Kuber Ventures has released a warning regarding “capacity constraints” in the Enterprise Investment Scheme (EIS) Market. EIS is a significant tax exemption encouraging investors to invest in earlier stage companies. The program is viewed as strategically important for the UK economy but also delivers powerful incentives to investors. Kuber says investors should start their due diligence now, ahead of the 2017 calendar year. Kuber pointed to changes in legislation that have impacted the EIS sector. Specifically, Kuber said that changes regarding renewable energy investment will slash some £500 million for the year 2016/2017. In previous years, Kuber estimated that approximately 1/3 of the total £1.6 billion invested under EIS came in the energy sector.
Supply vs. Demand
Kuber said compounding the issue, is the fact that renewable investments have historically been seen as an extremely low-risk investment in this space. Changes in legislation mean that investors will need to undertake in-depth due diligence on alternative EIS funds, to ensure the investment meets their preferred risk profile, while still ensuring tax incentivised returns.
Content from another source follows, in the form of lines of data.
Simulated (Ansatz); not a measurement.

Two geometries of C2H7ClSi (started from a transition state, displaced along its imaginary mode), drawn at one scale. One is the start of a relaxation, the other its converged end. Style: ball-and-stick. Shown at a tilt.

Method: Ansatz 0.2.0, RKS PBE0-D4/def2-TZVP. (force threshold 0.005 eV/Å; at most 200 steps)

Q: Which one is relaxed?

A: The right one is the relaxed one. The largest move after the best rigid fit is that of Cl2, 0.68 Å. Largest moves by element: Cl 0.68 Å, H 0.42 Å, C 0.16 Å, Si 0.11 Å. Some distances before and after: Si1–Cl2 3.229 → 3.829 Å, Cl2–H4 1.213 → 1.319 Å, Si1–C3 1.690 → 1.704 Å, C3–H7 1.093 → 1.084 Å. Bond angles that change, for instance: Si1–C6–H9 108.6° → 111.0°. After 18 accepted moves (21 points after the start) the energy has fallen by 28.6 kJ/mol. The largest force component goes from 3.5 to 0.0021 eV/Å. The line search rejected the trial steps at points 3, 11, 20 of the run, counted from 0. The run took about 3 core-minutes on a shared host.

Piers Denne, Head of Sales for Kuber Ventures, commented on their forecast:
“What we are seeing is a series of events that have combined to put severe pressure on the EIS market. With significant quantities of EIS maturing in the autumn and capacity predicted to be much tighter as a result of legislative changes in the UK, we are encouraging people to start their due diligence early ahead of the coming season. Advisers who delay in running due diligence on EIS investment houses and establishing access to capacity in the appropriate assets run the risk of not being able to secure the right assets.”
Mark Brownridge, Director General of the EIS Association, the official trade body for EIS investments, echoed Denne’s sentiment;
“What we have seen with the removal of renewable energy investment as EIS investments is HMRC and HMT stamping their authority to reiterate that the spirit of EIS is to fund small companies and encourage growth and development in those companies. For advisers and investors this means their due diligence on EIS schemes needs to be more detailed than ever and that they will need to explain to clients the relationship between growth investments and risk. Removing energy investments leaves a big gap on the supply side and advisers would be well advised to start the due diligence process as early as possible so that they can formulate their recommendation strategy and ensure their clients don’t miss out.”